As Donald Trump unveiled his “Fake News Awards,” Reporters Without Borders, the international press freedom advocacy group, lambasted the U.S. president for “grotesque” behavior and actions “unworthy of the country that adopted the First Amendment.”
In the first year of his presidency, Trump “has not let one week go by without attacking and denigrating journalists,” the Paris-based nonprofit said on its website Wednesday.
“Trump’s behavior is gradually pushing the United States towards an anti-journalist climate worthy of the worst countries for press freedom, although he swore to protect and defend this freedom at his inauguration,” the group’s secretary-general, Christophe Deloire, said in a statement. “By attacking journalists in this way and grotesquely treating the media as children, Donald Trump poses a major threat to U.S. democracy.”

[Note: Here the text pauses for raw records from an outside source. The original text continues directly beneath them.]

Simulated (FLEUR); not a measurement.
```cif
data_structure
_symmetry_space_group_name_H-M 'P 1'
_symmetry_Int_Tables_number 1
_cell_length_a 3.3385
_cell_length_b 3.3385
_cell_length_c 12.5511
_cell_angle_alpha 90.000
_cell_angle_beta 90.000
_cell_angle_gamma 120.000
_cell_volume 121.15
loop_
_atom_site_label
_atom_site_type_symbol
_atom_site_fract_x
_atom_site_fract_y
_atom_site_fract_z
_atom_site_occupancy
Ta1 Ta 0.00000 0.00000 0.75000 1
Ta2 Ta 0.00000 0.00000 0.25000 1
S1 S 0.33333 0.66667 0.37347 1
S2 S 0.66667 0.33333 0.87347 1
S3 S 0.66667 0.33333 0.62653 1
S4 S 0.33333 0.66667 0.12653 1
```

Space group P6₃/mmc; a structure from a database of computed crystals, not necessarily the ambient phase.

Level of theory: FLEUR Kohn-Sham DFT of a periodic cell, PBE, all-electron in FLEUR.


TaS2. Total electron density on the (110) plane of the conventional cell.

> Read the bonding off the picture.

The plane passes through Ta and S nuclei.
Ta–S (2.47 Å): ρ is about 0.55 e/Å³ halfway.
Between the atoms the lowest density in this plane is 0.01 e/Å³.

The Reporters Without Borders statement adds to fierce criticism of Trump’s administration by journalism advocacy groups. The Committee to Protect Journalists this month awarded Trump the title of the world’s most oppressive leader toward press freedom, and likened him to strongmen like Turkish president Recep Tayyip Erdoğan and Russian leader Vladimir Putin, who “have gone above and beyond to silence critical voices and weaken democracy.”
Reporters Without Borders, reacting to Trump’s “Fake News Awards,” said it was launching a social media campaign ridiculing the president’s anti-media rhetoric. It mockingly shows other world anti-press world leaders, including Turkey’s Erdogan, China’s Xi Jinping, and Iran’s Ali Khamenei, praising Trump for “his efforts and his creativity in trampling on media freedom.”
“With humor, this campaign points out that the U.S. president’s actions are unworthy of the country that adopted the First Amendment,” Deloire said.
Trump shared his “Fake News Awards” via Twitter on Wednesday night, linking to a GOP website post listing 10 news stories from media outlets including CNN and The New York Times that the president had deemed “fake.”
Many of the stories on the list had been corrected or amended by the outlets that had published them. All were critical of Trump or his administration.
Trump’s promotion of the so-called awards prompted backlash from people on both sides of the aisle.
Stuart Stevens, a veteran Republican strategist, told Politico that Trump’s peddling of the list was “an attack on the First Amendment.”
In a Washington Post op-ed this week, Sen. John McCain (R-Ariz.) blasted Trump’s “unrelenting attacks on the integrity of American journalists and news outlets,” which he said was providing “cover for repressive regimes” in other parts of the world.
“The phrase ‘fake news’ — granted legitimacy by an American president — is being used by autocrats to silence reporters, undermine political opponents, stave off media scrutiny and mislead citizens,” McCain wrote.
Reporters Without Borders said America’s reputation as an advocate for media freedom is rapidly eroding.
“After falling two places last year, the United States is currently ranked 43rd out of 180 countries in [our] World Press Freedom Index,” the nonprofit said.
The U.S. “will almost certainly fall even further” in the rankings for the 2018 index, the group said.